Recent

Author Topic: efficiency problem  (Read 43677 times)

marcov

  • Administrator
  • Hero Member
  • *
  • Posts: 11452
  • FPC developer.
Re: efficiency problem
« Reply #30 on: March 17, 2015, 10:29:19 am »
I fixed the code from my original post, and it was barely faster, despite the main (k) loop only have one asm instruction different (the rowstride addition from a stack variable instead of just inc(<register>).   Somehow I couldn't convince the compiler to register that (stride) variable.

For me that is a strange result, since in such cases Delphi is faster. Maybe still some inflexibility in the register allocator.

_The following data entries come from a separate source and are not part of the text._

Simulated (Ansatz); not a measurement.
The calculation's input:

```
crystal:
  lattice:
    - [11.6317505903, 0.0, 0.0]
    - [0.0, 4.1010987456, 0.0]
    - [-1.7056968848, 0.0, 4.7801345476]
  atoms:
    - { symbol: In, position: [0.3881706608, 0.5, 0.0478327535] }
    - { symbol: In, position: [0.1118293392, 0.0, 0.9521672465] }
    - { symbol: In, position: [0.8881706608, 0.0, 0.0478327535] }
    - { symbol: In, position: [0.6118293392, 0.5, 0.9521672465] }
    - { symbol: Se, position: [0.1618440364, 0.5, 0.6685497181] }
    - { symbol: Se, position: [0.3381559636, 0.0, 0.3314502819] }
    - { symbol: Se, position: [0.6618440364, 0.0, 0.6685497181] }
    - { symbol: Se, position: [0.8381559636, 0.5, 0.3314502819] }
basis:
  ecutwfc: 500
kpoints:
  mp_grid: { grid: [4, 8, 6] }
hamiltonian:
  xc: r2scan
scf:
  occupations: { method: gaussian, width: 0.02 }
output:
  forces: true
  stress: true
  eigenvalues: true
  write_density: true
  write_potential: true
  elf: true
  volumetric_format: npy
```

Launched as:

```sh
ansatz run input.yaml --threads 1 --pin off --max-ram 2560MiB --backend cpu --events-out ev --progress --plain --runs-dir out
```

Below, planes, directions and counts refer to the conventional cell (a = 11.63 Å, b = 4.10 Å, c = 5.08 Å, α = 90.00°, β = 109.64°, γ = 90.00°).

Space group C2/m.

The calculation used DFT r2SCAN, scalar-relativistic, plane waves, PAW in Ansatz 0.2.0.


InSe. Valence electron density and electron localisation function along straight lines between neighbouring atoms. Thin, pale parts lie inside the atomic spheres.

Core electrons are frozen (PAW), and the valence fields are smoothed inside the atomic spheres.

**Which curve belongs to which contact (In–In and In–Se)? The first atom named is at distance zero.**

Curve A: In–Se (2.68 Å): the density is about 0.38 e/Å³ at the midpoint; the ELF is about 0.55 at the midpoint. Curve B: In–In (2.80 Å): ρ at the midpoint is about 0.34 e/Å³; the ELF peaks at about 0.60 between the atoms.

Strange that something like that can have a magnitude 3x effect.  The times for me (i7-3770 3.1.1 -O4): ptrcode 3.3s, original code 10s, my code 9s. (so barely faster than the original array approach).   64-bit was 0.9s but there extended= double=8bytes it seems, corresponding to the observations argb32  already did.

I saw that the mat2 copy is done using stos/stosl, and the compiler seems to do some loop mods itself now.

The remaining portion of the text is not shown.